But as Ruby grew into adolescence, Alexander noticed that transgender girls have one specific issue when it comes to fashion: finding bikini bottoms they could confidently wear in public — that can "magically turn a pointy poker into a dainty dune, no tucking required," as the Rubies website explains.
"An item of clothing like Rubies swimwear can be a total game-changer for transgender and gender-creative children," said Jessica Herthel, co-author of children's book "I Am Jazz" with transgender activist Jazz Jennings.
"Being able to do something that most of us take for granted — namely, to go swimming without fear of being stared at or teased, or even targeted — can give a child a feeling of normalcy and belonging," said Herthel.
Alexander, an entrepreneur and veteran of the tech start-up world, developed the swimwear with Ryerson University's tech start-up incubator The DMZ, where he had access to a fashion accelerator and a garment engineer.

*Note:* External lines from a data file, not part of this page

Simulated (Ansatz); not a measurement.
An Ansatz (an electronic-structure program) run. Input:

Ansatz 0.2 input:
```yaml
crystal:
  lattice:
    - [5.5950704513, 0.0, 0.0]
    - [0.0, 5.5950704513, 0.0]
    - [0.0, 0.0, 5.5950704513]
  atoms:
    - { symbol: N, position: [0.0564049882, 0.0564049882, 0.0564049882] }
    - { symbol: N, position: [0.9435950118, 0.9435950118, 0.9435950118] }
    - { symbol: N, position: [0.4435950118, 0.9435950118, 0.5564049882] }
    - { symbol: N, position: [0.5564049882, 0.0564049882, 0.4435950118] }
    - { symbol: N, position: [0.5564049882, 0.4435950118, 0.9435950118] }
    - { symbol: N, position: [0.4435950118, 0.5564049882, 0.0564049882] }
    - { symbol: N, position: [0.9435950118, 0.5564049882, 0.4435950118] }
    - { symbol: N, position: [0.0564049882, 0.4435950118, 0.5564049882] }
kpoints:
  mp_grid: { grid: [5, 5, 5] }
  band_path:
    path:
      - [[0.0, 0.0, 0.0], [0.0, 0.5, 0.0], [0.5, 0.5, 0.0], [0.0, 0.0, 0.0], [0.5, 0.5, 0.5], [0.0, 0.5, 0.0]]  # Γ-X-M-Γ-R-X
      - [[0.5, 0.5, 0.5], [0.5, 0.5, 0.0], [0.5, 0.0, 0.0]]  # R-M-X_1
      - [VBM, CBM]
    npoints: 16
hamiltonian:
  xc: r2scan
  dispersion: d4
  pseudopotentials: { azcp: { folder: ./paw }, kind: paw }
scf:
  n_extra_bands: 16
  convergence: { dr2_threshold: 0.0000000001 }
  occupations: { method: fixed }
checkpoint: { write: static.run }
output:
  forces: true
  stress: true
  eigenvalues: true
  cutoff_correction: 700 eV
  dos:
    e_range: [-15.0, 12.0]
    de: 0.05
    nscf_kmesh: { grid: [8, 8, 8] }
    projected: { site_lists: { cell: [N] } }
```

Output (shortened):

"Everything I saw was heavily branded just to trans people and had a quilted pad in the front. They didn't look like normal bikinis," Alexander said. "I wanted to create a garment that looks and feels like a regular bikini and a brand that resonates with kids, not just trans kids."
He interviewed 50-60 different families he found in Facebook groups for parents of transgender children to see what they were looking for in swimwear. "The best businesses are ones that solve real problems," Alexander said. "I knew we had a problem, but I didn't know if everyone else did."
His designer made a prototype bikini bottom using spandex on the outside with a mesh liner that is able to gently compress and "pull things in" without causing discomfort. Alexander sent samples to 25 families in North America and Australia in December 2019 to solicit feedback. "The key was, they had to functionally work," he said.
Now, after finding children who have bought the bikini bottoms are wearing them as underwear because they make them feel so much more confident, Alexander is expanding the company to include real underwear made with a cotton fabric.
His goal, he says, is to make the lives of trans children like his own daughter better — and more unremarkable. "I want to focus on the positive stories about these kids and normalize them," Alexander said. "They're just kids. That's how people need to see them."
Herthel said the fact the swimwear line was developed by the father of a trans kid makes Rubies all the more inspiring. "The world needs more dads like Jamie Alexander who don’t just accept their children’s gender, but celebrate it," she said.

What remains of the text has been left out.